As you may have heard, Florida recently passed a bill called the “Don’t Say Gay” Bill, in an attempt to halt conversations in schools around LGBTQ+ topics, including history and health. Many people have voiced concern for this bill, and for good reason. While it may be masked as a good thing because this bill will “protect children”, it will instead be harming many children struggling to figure out their identities in a society that is ashamed they even exist.
As of now, the bill is designed primarily for kindergarten through third grade – only stating that LGBTQ+ topics talked about in schools after that age have to be vague and “age appropriate”. Many supporters of the bill say this is good, because young children shouldn’t be learning about sex – although there is so much more to LGBTQ+ topics than just sex, and having those people overly sexualized and boiled down to just their sexual relationships to fuel further hatred is honestly just gross and dehumanizing. But, what really qualifies as age appropriate? Of course young children do not need to be exposed to the graphics of sexual experiences, but they are exposed to heterosexual romance at even younger ages. From the moment kids are born, they are placed into very strict gender roles, and shown countless Disney movies with a beautiful princess and strong prince that always kiss at the end. So, is it that parents don’t want their children exposed to sexual or romantic content, or is it only okay when that content is heterosexual, because anything else makes the parents uncomfortable? After all, children are not born knowing how to hate – that is taught.
Learning the history of different groups is very important, I would argue especially with children, as they are young and often impressionable based upon their parent’s beliefs. It is critical that kids are taught a wide variety of topics and histories of people, even if those people vary from themselves, so they can grow and enter society as open-minded, compassionate adults.
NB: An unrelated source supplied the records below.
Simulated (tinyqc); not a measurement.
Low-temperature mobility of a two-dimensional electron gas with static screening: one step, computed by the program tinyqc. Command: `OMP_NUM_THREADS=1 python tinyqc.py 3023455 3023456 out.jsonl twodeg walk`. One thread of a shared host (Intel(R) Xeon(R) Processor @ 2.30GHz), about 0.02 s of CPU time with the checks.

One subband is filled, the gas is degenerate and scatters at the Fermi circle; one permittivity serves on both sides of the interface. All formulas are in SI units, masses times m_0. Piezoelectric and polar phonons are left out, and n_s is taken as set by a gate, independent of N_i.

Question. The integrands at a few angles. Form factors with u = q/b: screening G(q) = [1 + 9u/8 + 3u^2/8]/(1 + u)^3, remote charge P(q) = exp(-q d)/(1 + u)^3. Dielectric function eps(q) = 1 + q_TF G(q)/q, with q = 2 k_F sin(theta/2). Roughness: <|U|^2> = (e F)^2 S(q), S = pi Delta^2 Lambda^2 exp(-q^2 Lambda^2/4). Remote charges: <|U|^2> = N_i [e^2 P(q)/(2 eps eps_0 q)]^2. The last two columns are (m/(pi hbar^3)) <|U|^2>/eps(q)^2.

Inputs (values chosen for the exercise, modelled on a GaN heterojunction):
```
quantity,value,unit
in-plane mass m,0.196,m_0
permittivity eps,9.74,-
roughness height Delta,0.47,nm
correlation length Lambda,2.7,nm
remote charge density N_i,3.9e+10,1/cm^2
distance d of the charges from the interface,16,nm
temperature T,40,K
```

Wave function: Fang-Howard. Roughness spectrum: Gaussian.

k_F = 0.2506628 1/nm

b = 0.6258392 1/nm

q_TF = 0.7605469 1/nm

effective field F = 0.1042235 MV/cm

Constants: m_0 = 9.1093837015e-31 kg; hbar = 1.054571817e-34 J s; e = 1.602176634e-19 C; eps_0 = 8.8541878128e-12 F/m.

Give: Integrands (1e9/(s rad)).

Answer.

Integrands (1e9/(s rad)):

Lastly, many parents fail to realize that their child has the same possibility of being queer whether they are allowed to talk about it in school or not. Being queer is not a choice, or a phase, or something to be solved as long as they are never told the truths of things they may be feeling. All that does it hurt them. And LGBTQ+ youth, especially transgender youth, already have a much higher suicide rate than their heterosexual, cisgender counterparts. So, remind me again how this is protecting children?
Many schools across the country have staged walk-outs to show solidarity with the LGBTQ+ community. This is why it is so important to have these conversations in school, even if they can be uncomfortable at times. For children, queer or not, to learn about the sometimes devastating past of the LGBTQ+ community, the history of the riots and pride parades, and to include queer couples in conversations within sex education and health classes, can make such a huge impact on their lives. It can mean the difference on if a queer kid will feel comfortable in school surrounded by peers that accept them. It can mean the difference on if a queer kid will open up to their family members and have the courage to come out, knowing that their family won’t disown or disgrace them. It can mean the difference on if a queer kid commits suicide before they even reach adulthood and have the opportunity to live their lives free of shame or fear. That is way more important than “protecting” children from history, and that is why it is so important to continue to say gay.